I don't necessarily care for realism in a wargame. What I want is for me as a player to be in the same position of making decisions as the "fictional leader" in the game system who is making the decisions. Every wargame has higher-scale and lower-scale abstractions. That is, the game focuses on the details of a very specific scale. In Europe Engulfed, you don't care about an individual soldier getting shot in the leg. In ASL, you don't care about next month's fuel supply being cut off. CC:E puts the abstraction between me, the fictional leader, and the game. To me, the idea that "the cards really give you the feeling of lack of control just like a real battle" sounds really lame. In truth, it's probably more like "we wanted to include all the common wargame concepts without the complexity and this is what we ended up with". However, this comes at a cost. In ASL, I can at least TRY to do stuff. In CC:E, I usually can't even try to do what I want. It doesn't feel like my orders are getting lost or being disobeyed. It feels like I am locked in a room unable to speak at all. If you really wanted the uncertainty of orders getting through or being carried out, there are simple ways to design that in that make sense. The designers wanted the feel of a card-driven game. That's fine. There's no need to make excuses for it.

capadotia wrote:
I think any real commander would say that the bird's eye view of the battle field with your cardboard soldiers mindlessly obeying your clockwork orders is far more unrealistic...

ASL units do not mindlessly obey. In ASL, it is virtually impossible for a unit to charge a heavy machine gun nest from a few hexes away across open ground. In CC:E, it can be very easy. In fact, it can be impossible to prevent. Sound realistic?

capadotia wrote:
...than a squad that decides it doesn't want to fire on an advancing enemy and keeps their heads down daring to disobey what you can see would be the best course of action.

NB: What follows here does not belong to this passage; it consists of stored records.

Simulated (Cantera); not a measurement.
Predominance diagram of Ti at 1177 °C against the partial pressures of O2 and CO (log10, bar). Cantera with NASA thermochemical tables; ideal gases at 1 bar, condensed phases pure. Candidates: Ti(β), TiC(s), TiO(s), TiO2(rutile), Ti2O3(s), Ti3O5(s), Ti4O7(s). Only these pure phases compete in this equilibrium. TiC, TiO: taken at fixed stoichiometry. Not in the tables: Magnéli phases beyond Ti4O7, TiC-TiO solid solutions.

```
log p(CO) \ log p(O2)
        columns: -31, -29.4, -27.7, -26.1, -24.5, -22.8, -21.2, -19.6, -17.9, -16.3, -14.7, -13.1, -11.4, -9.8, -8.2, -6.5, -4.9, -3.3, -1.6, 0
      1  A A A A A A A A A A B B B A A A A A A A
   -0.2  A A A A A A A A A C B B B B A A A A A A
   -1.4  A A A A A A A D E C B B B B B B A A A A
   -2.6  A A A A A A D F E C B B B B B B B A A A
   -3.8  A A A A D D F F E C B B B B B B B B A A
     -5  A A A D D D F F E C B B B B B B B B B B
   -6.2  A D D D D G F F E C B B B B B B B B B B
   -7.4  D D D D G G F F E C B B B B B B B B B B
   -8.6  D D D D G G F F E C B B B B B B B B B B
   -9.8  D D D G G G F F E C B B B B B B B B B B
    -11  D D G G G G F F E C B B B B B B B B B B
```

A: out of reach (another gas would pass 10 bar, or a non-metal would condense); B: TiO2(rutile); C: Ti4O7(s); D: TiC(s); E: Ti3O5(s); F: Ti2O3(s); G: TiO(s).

ASL has lots of concepts that cover this kind of thing (broken units, pinned units, malfunctioning/broken weapons, cowering) in addition to simple no-effect results. The difference is that, in ASL, the uncertainty of battle is a RESULT of your choices instead of a pre-ordained limitation.

capadotia wrote:
The fact that things don't always go according to plan is what makes this system great.

This is perfectly true of ASL as well.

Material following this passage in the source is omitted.